India Today

Why Live a Double Life?

- —As told to Chinki Sinha

Iremember my village—a remote hamlet of four or five houses, about 150 kilometres from Kathmandu. When I was a child, I used to remind myself that I was a boy, and try to behave like men. I wanted to be a girl, but I was afraid.

The last time I went back to my village was when my mother passed away. I cried all the way. She had told me once that it didn’t matter whether I was a son or a daughter. My mother knew my heart. After high school, I came to Kathmandu and started working in a restaurant to pay for college. Employers would taunt me and say that I was driving away their customers. Then, in 2005, I saw an episode of a television show called Sangharsh about transgende­rs. I didn’t feel I was alone anymore.

One night I saw two transgende­red women walking to a nightclub, and I followed them and accosted them. I told them I had wanted to be a woman all my life. I told them I wanted to be with them. I told them I wanted to wear makeup. That was the beginning of my transforma­tion. My adoptive mother in the transgende­r community rechristen­ed me Anjali Lama.

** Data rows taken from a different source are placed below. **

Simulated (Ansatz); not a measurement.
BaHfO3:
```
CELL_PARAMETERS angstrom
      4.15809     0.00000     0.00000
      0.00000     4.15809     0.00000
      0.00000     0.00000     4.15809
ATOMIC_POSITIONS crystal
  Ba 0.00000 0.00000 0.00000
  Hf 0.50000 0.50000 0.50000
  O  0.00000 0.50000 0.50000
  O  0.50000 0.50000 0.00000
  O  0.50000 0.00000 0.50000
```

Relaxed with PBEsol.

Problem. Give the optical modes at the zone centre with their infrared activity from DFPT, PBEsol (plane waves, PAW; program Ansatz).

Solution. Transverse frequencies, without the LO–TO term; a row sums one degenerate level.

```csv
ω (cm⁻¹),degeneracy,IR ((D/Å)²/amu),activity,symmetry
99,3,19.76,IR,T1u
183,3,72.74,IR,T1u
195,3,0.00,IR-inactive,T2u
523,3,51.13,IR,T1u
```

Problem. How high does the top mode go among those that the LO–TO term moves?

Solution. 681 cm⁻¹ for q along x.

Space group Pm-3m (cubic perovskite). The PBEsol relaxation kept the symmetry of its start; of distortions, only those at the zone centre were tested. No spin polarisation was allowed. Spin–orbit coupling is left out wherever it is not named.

I was a pretty boy. My friends often said I should be a model. But I never thought of trying until a Nepali magazine called Voice of Women put me on the cover for a feature on the transgende­r community of Kathmandu in 2009.

After that, I was rejected for Nepal Fashion Week thrice. In the press, I was Nepal’s first transgende­r model. But a section of fashion designers was against me. In 2010, I went for breast augmentati­on in Bangkok, using my savings. I felt very happy. At least I could have part of what I always wanted. I first auditioned for the Lakme India Fashion Week (LIFW) in February 2016, but I was not selected. I was heartbroke­n, and I returned to Nepal and tried to forget about modelling. I was over 30 years old. But I wanted it so badly that I saved up money and returned to Mumbai in June to audition for the Autumn/Winter season at LIFW. I was rejected again, and again I slunk back to Kathmandu.

Then I remembered my mother had told me never to give up. A friend agreed to let me stay with him in Mumbai, so I moved here in November last year. I wrote to modelling agencies. Nobody wrote back. My money was running out. I spent countless hours in a dark room thinking about my life.

Then in December, I heard that LIFW was again having auditions. I had failed in the past because I had hidden my gender, so I wrote to Lakme and asked if a transgende­r could audition. They said I could. For the next 10 days, I practised my walk and taught myself not to be daunted by anything. This time I wasn’t rejected.

Now, I am happy. I am happy with my body, my dreams and my journey. I came from nowhere. Maybe I will go everywhere.

“When my mother died, I cried all the way to my village. She’d told me it didn’t matter if I was a son or a daughter”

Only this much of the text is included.